(04 Apr 2026, 9:15 pm)Adrian wrote One of the Mayor's criteria is also to grow mileage, particularly in rural communities, but irrespective of that, they would have had to look at routes, timetables and everything else associated with it. I don't understand the point you're making, because how do you present a franchising scheme assessment, proving that it is financially the right thing to do, without a comprehensive review of everything that is in place now?
Yes, they'll start with the network as things stand (or at a point frozen in time, which I believe is 2024), but they'll have short, mid and long term plans to better the network. It'd be insane for them not to, otherwise how are they going to weigh up the bids for the tenders they put out?
Nexus and NECA are two separate organisations btw, and to my knowledge they don't share staff, other than Tobyn having oversight of Nexus from NECA.
Sorry thought I replied, but I don't really see why they need to look at routing on a specific basis. Surely the point is to see whether it's sustainable - as it is - rather than how you're going to grow it with predetermined growth figures. The tenders etc, will be getting done once the franchising has been confirmed (which it hasn't yet). Otherwise you'll be biased as there's no way you can say with confidence that the private operators would make changes aswell.
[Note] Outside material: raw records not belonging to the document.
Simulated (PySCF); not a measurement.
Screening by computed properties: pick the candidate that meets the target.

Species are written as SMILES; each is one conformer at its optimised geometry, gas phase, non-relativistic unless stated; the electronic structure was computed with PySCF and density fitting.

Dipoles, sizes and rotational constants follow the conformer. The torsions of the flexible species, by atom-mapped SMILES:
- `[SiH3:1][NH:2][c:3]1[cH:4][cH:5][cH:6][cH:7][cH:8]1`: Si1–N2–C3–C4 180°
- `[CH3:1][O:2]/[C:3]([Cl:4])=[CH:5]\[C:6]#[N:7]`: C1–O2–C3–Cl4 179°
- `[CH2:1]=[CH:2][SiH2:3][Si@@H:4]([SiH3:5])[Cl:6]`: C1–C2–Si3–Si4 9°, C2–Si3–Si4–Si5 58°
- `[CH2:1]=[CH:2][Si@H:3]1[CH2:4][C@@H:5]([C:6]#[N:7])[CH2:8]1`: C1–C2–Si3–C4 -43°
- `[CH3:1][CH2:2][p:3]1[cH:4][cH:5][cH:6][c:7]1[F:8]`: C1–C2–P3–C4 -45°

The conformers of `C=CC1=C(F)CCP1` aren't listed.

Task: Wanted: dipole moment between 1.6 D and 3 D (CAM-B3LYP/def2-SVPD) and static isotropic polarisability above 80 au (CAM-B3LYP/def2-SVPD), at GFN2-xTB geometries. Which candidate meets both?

Yeah I know with Nexus/NECA, they should be merged though imo; or partially merged anyway. Anything which isn't operations, should be merged into NECA, similar with NCC and DCC. There's some assets out there like Mark Ellis with Northumberland CC which would be an asset imo. Get all the planning team in one place rather than split up similar to London who have TFL (NECA) and London Underground (Rest of Nexus, they can do the ferry too).
I'm sure there's lots of arguments for/against but I'm sure there's arguments that it'd be better to franchise out the rest of Nexus aswell like everyone else does bar TFL.